Nearshore Americas

The Art of the Pushback: Six Winning Ways to Get Your Point Across to Clients

A responsible outsourcing provider is expected to respond to a buyer’s query with a clear and open assessment of the status of a contract, as well as the risks involved in an expanded engagement. They are also expected to push back if they feel they know how to do things better. But difficult news can be tough to deliver, and not every provider has the same approach. Below are six key steps to pushing back with clients – with specific pointers on 

1: Don’t Push Back out of Deference

Providers can create headaches when they defer too much to the client, and even risk losing credibility. No one wants a provider to waste the client’s time. “I know of one story with a major provider in which they were far too open, asking the client how to classify and escalate tickets,” says Andy Woyzbun, Executive Advisor at Info-Tech Research Group. “When you are entering into a relationship, you expect expertise, and you want the provider to push back with standard operating procedures, documentation, and optimized service metrics. This is what they are being paid for – not just labor, but best practices.”

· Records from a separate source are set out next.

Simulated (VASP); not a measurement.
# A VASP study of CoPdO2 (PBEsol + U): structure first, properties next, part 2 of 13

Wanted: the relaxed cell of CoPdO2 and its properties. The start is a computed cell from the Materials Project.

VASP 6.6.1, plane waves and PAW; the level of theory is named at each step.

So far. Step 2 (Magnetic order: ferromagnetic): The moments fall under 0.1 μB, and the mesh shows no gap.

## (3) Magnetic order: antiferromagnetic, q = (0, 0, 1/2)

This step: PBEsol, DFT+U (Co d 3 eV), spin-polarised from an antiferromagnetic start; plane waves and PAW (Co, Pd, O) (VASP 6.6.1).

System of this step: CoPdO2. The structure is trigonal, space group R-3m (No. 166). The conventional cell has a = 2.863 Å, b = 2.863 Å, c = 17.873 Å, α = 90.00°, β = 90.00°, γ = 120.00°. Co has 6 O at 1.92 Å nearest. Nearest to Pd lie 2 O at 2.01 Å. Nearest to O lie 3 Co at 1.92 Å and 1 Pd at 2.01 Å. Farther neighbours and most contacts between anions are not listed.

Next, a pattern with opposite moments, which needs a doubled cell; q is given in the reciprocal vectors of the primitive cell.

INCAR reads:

2: Metrics Make the Push Back

A provider can use standardized metrics to benchmark performance and push back when key indicators are failing. In fact, when the data add up, a client will expect a provider to respond. “Larger engagements will require more metrics, and that is part of the challenge,” says Leo Palacios, a delivery manager with Dextra Technologies, which is headquartered in Monterrey, Mexico. “You need to improve SLAs to help them out and give them the ability to measure things.” This is where standardization can deliver immense value – and make push-back relatively straightforward. It is also where a large provider can help. “If you look at a large company like TCS, there is benefit in aligning with what works for them,” says Woyzbun. “In this context, push-back is less political, because the provider can use metrics taken across their entire client base, and let you know if you are underperforming.”

3: A Single Point of Push Back

Whether it is a resource or technology issue, push-back is best handled in a proven fashion by key members of the provider’s team, with the delivery manager having the central role. “You need to have a delivery manager on the account who owns the process,” says Palacios. “On a large project, there might be more than one manager, but they have to be confident they understand the issue and are communicating clearly.” This is most necessary in agile application environments, where the provider is involved in the client’s full development process, ensuring requirements from testing to delivery. In this context, the reality is more one of collaboration than pushback, with fixed resource allocation a necessity to allow for ongoing cost assessments on both sides. “Governance is key, at all levels, and a clear roadmap,” says Steve Rudderham, an outsourcing professional who formerly headed the Global Transitions and Delivery Excellence teams for Capgemini. “Otherwise, any grey areas will be exploited on time and cost.”

4: Push Back the Value of Improved Resource Allocation

When the value is self-evident, and the explanation brief, push-back is a must, and that is often easiest to explain in the context of resource allocation. If the decision results in the more efficient use of labor, then the conversation can be brief and easy, with little resistance expected on the client side. Here, the standardization argument again comes in to play. “A simple example might be an outsourced help desk,” says Woyzbun. “Providers want the flexibility to have individuals who are not necessarily allocated full-time to one client, and they can only do that if operating features and log-in functions are standardized.”

When the push-back argues for a process change (i.e. standardization) that is tied to clear savings (i.e. improved resource allocation), the conversation is usually a painless one. By comparison, Woyzbun says that push-back that increases complexity is a tougher sell. “Clients want some configurability, but if you are pushing back too hard by deviating from standardized systems, you might be asking for trouble.”

5: Push early, or Pay Later

Given the importance of governance issues throughout an engagement, it is crucial that the early phases of a ramp up test the ability of the client and provider to collaborate. “The client is expecting some sort of reengineering of their processes, and early-phase push back can be crucial for assessing things like invoice processing estimates,” says Rudderham. “It is at this point that SLAs can be adjusted for issues like quantity and process flow.” This then protects both parties from risks later in the engagement, where a provider might suggest something only to find that the client responds with a ‘my way or the highway’ attitude.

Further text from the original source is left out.